You’re going to retire?!
Oh yes.
When?
In two years.
Well, let’s talk a little bit about the burnt Basque cheesecake. Tell me more about the origin story.
I used to do tests in the kitchen. I would come to the kitchen on Mondays when the bar was closed. I started doing tests with a recipe from one of my books. Looking at different recipes, I made combinations, mixing and comparing the results of all of them. I was testing lots of different things, like a chocolate mousse, a white and dark chocolate cake, mango creams… I worked on them a lot. Pintxos, too, because this is a pintxo bar, after all. At the time, you don’t know, you’re doing what you’re doing to make the establishment better, but you don’t know which dish will be more important than the others—your clients tell you that.
In my upcoming pintxo book, you told me the cheesecake was ‘born’ in 1988. Is that right?
Yes, a year or so after I started working with my family. My father was funny, he said about the cheesecake, “Santi, that thing you made, don’t ever stop making it.”
When you started making the cheesecake, what cheese did you use? The one you use now?

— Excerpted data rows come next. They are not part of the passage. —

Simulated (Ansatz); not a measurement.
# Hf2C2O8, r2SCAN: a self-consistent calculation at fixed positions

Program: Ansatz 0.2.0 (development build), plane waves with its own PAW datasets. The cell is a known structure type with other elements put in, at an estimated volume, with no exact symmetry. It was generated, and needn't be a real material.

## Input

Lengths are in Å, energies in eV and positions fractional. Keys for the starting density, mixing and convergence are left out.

No, now we use a different one. At the time, we used quark-style cheese, and that was really good, too. I remember taking the car after lunch service and driving around to look for different cheeses at the shops and supermarkets. At one point, I was doing a mixture of cheese until I finally found a cream cheese that I thought gave a good result. We used one brand for a while, then another gave me a discount, and we changed brands. And the cheesecake was even better! You have to adapt to where you are; that’s the secret.